Alpha Mule - Peripheral Vision (2017)


Written by Daniel Boyer, posted by blog admin

Peripheral Vision is a rustic slab of roots-driven Americana; the debut from Alpha Mule, an economical rockin’ country duo.  The band is made up of Joe Forkan on vocals/guitar and Chris Stoner on banjo/guitar.  A host of guest musicians contribute to this strong set of 10 originals with 5 bonus tracks that include tunes that didn’t fit with the main arc of the album and duo versions of a few of the tracks before additional instrumentation was added.  This pair has a strong ear for intricate vocal melodies and the diamond sharp lead strings and earthy rhythmic pushes hold everything together with a rock-solid, lockstep groove that never lets up. 
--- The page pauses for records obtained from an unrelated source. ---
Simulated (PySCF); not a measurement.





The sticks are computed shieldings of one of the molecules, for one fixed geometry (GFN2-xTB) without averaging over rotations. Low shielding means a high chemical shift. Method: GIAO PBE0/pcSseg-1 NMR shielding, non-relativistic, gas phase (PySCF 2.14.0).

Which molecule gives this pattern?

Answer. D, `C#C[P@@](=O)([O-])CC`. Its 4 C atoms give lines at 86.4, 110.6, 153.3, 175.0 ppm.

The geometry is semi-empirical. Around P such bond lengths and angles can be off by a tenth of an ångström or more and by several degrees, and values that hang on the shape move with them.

This is the kind of stuff that my grandpa and even my dad called country and thusly it’s what I think of when I hear the word “country” tossed around as well.  You’re hard pressed to find music this good in the genre on any of the FM radio stations (and even some of the online ones), so this release is a real treat for fans of the authentic Nashville twang.  The bar is a lofty one indeed, the standard to meet laid down on kick-off anthem, “Corpus Christi.”  Bolstered by a raw, pure interpretation of the genre but accessible in Forkan’s hearty melodic vocals, this track sets off a dust storm of racing banjos, fluid acoustic guitar riffs, deeply anchored support from upright bassist Joey Burns and folky vocal harmonies.  Despite the song being a tough act for the twosome to follow, they hit shivering highs on every successive track which proves that they are no one trick pony.  “On the Moon” calls to mind Frank Black’s work on the folk-country masterpiece, Fast Man Raider Man.  Light taps of percussion intertwine numerous well-plotted acoustic guitar melodies, touches of pedal steel and Stoner’s creative banjo pickin’.  Some catchy whistled melodies softly switch up the vibes again before the song returns to the same soulful mid-tempo mode it began with. 

You couldn’t get more real deal country than the Hank/Patsy creeper that is the album’s title track if you built a time machine yourself and travelled back to the genre’s way back roots.  It’s a slick little number that trades revved up bluegrass speeds for a comely slow burn with uplifting dual acoustic melodies, snappy grooves on the banjo, root note centered bass, Hammond organ buried deeply in the background and a show-stopping vocal delivery from Joe that will instantly get caught in your ears.  It’s followed by the moody crawl of “The Distance” that takes the brisk evening grooves of “Corpus Christi,” slow them down considerably and inlays a few trumpet accoutrements into its melancholy second half for a very complete piece of work.  They completely transition their sound to the expressive, speeding bullet rockabilly/bluegrass split of album highlight “Pavlov” and its white lightning guitar/banjo shakedowns.  “Mule in the Mine”, keeping with a similar song-to-song ethic, offers up more of the same but trades some of the bluegrass feel for fast-paced folk meditations. 

The remainder of the album is held together firmly by down-tempo softness in the form of several ballads, “Step Outside,” “The Ballad of Huell Howser” and closer “Empire.”  A late album standout arrives in “Music of Our Hearts” mix of country and folk with excellent banjo jammin’ leading the way alongside organ, keyboards and trumpet.  This final quartet of tunes is truly a testament to Peripheral Vision’s many different genre exploits and the sheer musical variety on hand.  Anyone with a hankering for folk, country, bluegrass and other Americana sounds of the distant past would do well to grab the latest by Alpha Mule.